The 77% Weekly

The 40/52 weeks-a-year, spiritual-religious newsletter 

04/40From Rabbi Brian

Some Learning on Learning

 

Today’s newsletter is a little less spiritual-religious, and a little more educational. The topic is learning.  As I love learning, I thought you might enjoy this too.  It’s a little meta-learning – we will learn about how we learn.


Lev Semyonovich Vygotsky was a 20th century educational theorist who came up with several great ideas pertaining to thought, language, and learning. I want to share two of his brilliant ideas with you that I picked up when I went back to graduate school for a Masters in Education.

 

Language/Thought

Vygotsky suggested that thought and language are intertwined. As we think in language, it is difficult – if not impossible – to separate our thoughts from our language. Go ahead and try!

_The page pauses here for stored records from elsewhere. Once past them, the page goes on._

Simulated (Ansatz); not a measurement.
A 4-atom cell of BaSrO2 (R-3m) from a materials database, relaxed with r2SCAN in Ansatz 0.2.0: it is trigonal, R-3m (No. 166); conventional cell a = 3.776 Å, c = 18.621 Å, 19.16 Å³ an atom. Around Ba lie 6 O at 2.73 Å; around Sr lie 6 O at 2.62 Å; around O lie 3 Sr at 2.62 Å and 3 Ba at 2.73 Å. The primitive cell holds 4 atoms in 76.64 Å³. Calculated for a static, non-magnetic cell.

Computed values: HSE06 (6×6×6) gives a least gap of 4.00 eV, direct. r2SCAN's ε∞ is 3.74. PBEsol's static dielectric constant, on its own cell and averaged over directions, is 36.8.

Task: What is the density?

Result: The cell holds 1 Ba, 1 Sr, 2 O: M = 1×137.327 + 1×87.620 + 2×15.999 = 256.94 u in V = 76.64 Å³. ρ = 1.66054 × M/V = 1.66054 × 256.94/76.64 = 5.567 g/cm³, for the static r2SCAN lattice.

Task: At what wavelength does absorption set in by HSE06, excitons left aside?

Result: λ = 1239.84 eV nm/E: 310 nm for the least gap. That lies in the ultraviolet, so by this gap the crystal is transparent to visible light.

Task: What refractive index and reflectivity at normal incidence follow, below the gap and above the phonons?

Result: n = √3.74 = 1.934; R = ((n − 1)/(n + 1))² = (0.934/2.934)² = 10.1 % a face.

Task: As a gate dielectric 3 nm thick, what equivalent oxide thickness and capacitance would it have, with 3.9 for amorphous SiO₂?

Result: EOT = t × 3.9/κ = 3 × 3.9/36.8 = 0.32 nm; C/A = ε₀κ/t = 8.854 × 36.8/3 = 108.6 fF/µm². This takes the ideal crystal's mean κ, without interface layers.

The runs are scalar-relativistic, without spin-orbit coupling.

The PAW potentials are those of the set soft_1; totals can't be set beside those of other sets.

Vygotsky futher proposed that the clearer we are in our language, the clearer our thinking can be. And this is most important.

People who have a good grasp over language — both in vocabulary and grammar — tend to have clearer thinking than those who do not. The former are able to express themselves more easily and be understood more frequently. The latter — those with a limited vocabulary and poor grasp of grammar — might find communication more difficult.

 

Z.P.D.

Vygotsky is most famous for his explanation of the Zone of Proximal Development (ZPD). The meaning of this term is a little complicated at first, but I’ll explain it to you using your hands as a metaphor:

  • Your left hand is everything you can’t do and need others to do for you.
  • Your right hand is everything you can do without help, without even thinking about it or putting much effort into it.

 

The distance between your two hands is the zone of proximal development. It’s the difference between what you’re incapable of achieving and that which you can do flawlessly. Learning is all the stuff in between.

 

Now, let me break down the stages of your ZPD – the space between your hands – so you can see how learning works.

 

(It amazes me that so few of us, despite our years of schooling, never learned about how learning happens!)

 

Imagine that in between your hands (what you don’t know on the left and what you do know on the right), there are these three additional spaces:

  • How well you can do something with a lot of help (2)
  • How well you can do something with a little help (3)
  • How well you can do something on your own, but it’s a little choppy as you guide yourself through what you’re doing. (4) It’s that stage before mastery when you have to instruct yourself in the way that the person in the previous stage would instruct you, if they were still helping you.

(My students, to whom I teach this, often believe that they know something when they are only on stage 4.  And, this isn’t good.  You’ll find out why in a moment…)

  

Here are all five stages: 

  1. you can’t do the task
  2. you can do the task assisted 
  3. you need some help
  4. you can do the thing on your own – albeit awkwardly
  5. you can do the thing seamlessly without even thinking about it.

Vygotsky pointed out that in times of stress, or for some other reason, we slip back into a previous state. (Students taking a test know this all too well.)   

Sometimes we go from 5 to 4! We move backwards… we go from being able to do something flawlessly to doing it awkwardly. Why is this?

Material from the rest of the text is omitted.